2. Consider that Honora chose to leave St. Botolphs, for the first time in many years, rather than pay her taxes and that, when leaving Italy, Honora passed out many lire to strangers of all types. Is this behavior contradictory? What is Honora's relationship to money? How does this extend to her concept of family and self? Did Honora's time away from St. Botolphs change her?
3. Coverly's boss, Cameron, experiences paranoid delusions. Despite this, he holds a seemingly important position within the organization in which he and Coverly work. What elements of Cameron's personality lend validity to him as character? Is he simply a "mad scientist" stereotype? What was in the suitcase? How critical was its loss by Coverly? Why didn't Coverly try to open it?
4. Adultery and promiscuity play an important role in The Wapshot Scandal. Why? What are the characters hoping to gain? Are they successful?
5. The Waphsot Scandal takes place in the Cold War period. How tangible is the characters' fear of science -- how fully do they understand the world outside themselves? Can insularity be an effective protection against an unknowable world?

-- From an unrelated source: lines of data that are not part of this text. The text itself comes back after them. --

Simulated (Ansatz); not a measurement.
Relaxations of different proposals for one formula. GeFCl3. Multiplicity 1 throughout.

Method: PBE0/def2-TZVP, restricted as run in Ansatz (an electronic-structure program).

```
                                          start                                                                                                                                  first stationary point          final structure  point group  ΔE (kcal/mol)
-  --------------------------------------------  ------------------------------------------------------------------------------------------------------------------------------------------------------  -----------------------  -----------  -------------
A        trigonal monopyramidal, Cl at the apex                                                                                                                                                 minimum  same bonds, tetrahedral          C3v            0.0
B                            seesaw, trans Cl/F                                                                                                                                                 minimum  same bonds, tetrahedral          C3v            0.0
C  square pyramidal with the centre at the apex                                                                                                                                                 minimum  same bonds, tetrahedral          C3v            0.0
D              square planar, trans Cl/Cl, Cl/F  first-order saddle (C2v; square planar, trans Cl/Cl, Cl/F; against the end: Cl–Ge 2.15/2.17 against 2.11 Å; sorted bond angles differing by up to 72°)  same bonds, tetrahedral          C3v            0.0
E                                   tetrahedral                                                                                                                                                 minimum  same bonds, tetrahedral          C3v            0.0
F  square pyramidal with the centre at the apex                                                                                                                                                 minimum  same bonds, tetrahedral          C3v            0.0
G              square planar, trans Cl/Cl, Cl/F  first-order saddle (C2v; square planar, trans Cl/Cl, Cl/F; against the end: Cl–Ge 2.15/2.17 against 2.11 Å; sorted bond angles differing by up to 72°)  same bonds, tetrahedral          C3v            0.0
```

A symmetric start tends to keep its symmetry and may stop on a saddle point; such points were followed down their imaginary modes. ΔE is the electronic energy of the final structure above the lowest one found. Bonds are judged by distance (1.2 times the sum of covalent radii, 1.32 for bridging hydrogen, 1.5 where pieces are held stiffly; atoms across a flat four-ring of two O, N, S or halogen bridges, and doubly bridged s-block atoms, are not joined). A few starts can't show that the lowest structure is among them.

6. Cheever is skilled in using seemingly insignificant events in his characters' lives to expose their emotional complexities. Can similarly insignificant events in our lives help us to better understand ourselves and others? Is it possible to recognize these moments in the midst of our daily routine? Or, is this merely a method novelists contrive to help them tell their stories?
7. The Wapshot Chronicle and The Wapshot Scandal are studies of sadness, madness, and melancholy and portray individuals who yearn for self-expression within a society whose values make it difficult to achieve this freedom. Do any of the characters achieve freedom in this way?